About a year ago, I published a post titled, “There Are Officially Too Many MBA’s.” Hyperbolic, perhaps, but it’s undeniable that salaries for new MBAs have decreased since the recession, which suggests the market is glutted with business-school grads.
In a new poll reported in Businessweek, 44% of employers told the Council on Graduate Management Admission they wouldn’t pay more for new MBAs—and might even cut salaries for fresh business-school grads. Another 45% said they’ll just pay enough to keep pace with inflation. Only 65%of respondents were in the US, but it gives you a sense of tepid market for MBAs.
Expected Change in 2013 Base Salaries Compared With 2013
That’s not even worst recent news about MBA hiring.

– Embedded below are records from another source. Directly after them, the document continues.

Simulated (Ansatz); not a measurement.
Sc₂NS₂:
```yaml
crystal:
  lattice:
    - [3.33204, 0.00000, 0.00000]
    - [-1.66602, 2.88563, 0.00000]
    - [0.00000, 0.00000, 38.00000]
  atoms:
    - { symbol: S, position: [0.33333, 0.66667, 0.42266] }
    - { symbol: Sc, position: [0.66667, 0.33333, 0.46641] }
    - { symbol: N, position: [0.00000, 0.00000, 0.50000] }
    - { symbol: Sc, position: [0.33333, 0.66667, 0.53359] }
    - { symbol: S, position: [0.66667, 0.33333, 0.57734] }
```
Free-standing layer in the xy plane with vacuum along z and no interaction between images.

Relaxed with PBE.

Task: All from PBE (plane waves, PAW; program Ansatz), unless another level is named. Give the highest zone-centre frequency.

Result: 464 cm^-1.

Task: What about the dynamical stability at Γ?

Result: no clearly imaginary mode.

In November, Michigan State’s Collegiate Employment Research Center projected that recruitment would tumble nearly 25% next near, based on a survey of hiring plans by some 6,500 employers. The center expects a whopping 58% decline in finance, a traditional bastion of MBA hiring. Meanwhile, the center expects hiring to improve for bachelor’s degree and PhD holders.
Is this the sound of a bubble popping or a tiny market correction? We don’t know. But after a decade where MBAs grads grew by an amazing 74%, it’s possible we’re seeing some air being let out of a bubble.